This hierarchical system also fosters a culture where those who have done their time in trenches feel that they deserve the right to assert their authority over the new class of entry-level workers. This is coupled with the belief that because fashion is a creative industry, it’s acceptable for those at the top–designers, stylists, magazine editors–to act erratically or be verbally abusive, all in the name of artistic genius. But in an environment where people talk casually about suffering for the sake of the art, it’s easy for those who are lower down in the pecking order to be abused. And as it happens, many of the black people who are able to break into the fashion industry aren’t able to make it past the lower ranks.

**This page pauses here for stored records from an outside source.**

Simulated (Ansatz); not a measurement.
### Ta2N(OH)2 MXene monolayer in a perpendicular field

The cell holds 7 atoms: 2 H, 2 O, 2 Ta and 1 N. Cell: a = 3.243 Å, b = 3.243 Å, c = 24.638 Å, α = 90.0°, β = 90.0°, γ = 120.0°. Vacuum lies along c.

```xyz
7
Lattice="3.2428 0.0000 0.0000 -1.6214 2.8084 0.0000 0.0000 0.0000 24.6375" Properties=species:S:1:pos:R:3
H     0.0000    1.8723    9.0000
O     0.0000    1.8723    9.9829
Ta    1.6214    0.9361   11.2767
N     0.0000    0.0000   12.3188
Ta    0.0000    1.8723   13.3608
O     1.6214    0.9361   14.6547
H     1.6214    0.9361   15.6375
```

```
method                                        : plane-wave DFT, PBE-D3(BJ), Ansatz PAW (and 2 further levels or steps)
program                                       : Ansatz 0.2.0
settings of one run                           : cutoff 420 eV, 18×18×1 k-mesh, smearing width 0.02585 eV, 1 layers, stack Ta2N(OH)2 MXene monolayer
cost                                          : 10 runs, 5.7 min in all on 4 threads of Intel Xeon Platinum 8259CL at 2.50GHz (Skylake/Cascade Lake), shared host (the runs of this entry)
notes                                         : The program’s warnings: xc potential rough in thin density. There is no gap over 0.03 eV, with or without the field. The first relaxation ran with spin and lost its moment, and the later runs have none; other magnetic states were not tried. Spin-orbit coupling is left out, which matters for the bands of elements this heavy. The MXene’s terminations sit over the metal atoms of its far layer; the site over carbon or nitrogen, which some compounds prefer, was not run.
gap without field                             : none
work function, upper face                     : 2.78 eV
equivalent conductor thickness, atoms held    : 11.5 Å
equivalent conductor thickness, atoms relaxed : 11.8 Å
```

Then there is the monolithic notion of beauty that the fashion industry is guilty of perpetuating. Over the past few decades, emaciated bodies have been considered beautiful. Designers have often said that thin models are better able to highlight the artistic elements of clothing. But it’s also important to consider how these ideas of beauty have intersected with race. There’s now a body inclusivity movement that is fighting back against the idea that larger, curvier bodies are less attractive. Everyone from top red carpet designers like Christian Siriano to mainstream brands like J.Crew are getting into the plus size market, creating high quality and elegant clothes for larger women. And separately, modeling agencies and fashion magazines have been pushing to feature more black women. However, we’re just at the beginning of this process, and as the New York Magazine feature revealed, biases against curvy or dark-skinned models are still rampant.
Yes, it’s important to feature black models in shows and on magazine covers, and to bring more black designers, photographers, and magazine editors into top roles. But it’s just as important to delve into the deeper racist dynamics that don’t go away just because Beyonce’s on the cover of Vogue or Virgil Abloh is at the helm of Louis Vuitton.
Gucci’s recent partnership with Dapper Dan provides a good model for how to bring more black voices into fashion without ignoring the deep-seated history of racism under the surface. In the 1990s, designer labels like Gucci and Louis Vuitton were all the rage, and while people on the streets of Harlem coveted these brands, they also felt that they weren’t designing clothes that fit with their aesthetic. Dapper Dan, an African-American tailor from New York, stepped in, creating hip streetwear–like bomber jackets and track suits–plastered with bootleg logos from these brands.
His creations were worn by black royalty of the time, including boxers and hip-hop artists. Gucci, among other European luxury houses, eventually sued Dapper Dan for copyright infringement, forcing him out of business. Couched in all this legal language was racism: These companies didn’t seem primarily worried about the loss of revenue, they simply did not want to be associated with black people, because they felt it would tarnish their brands. But a few years later, when streetwear moved beyond black communities and became mainstream, many of these luxury brands ended up co-opting black style–including work inspired by Dapper Dan–but put them on white models.
Last year, Gucci’s creative director Alessandro Michele sent a model down the runway in an outfit that was a close replica of one that Dapper Dan had created three decades before, a move that came as a shock to fashion observers around the world. Gucci then surprised everyone further by announcing that it would be partnering with Dapper Dan, helping him reinstate his Harlem atelier, and featuring him in marketing campaigns. The move placed a black man at the center of an Italian luxury brand, highlighting his work and style. But it also acknowledged the vexed history between Gucci and Dapper Dan.
Ultimately, overcoming racism in fashion doesn’t just come down to including more black people in the conversation. It means allowing that conversation to go into thorny territory, like addressing how black people and their culture have been both devalued and appropriated.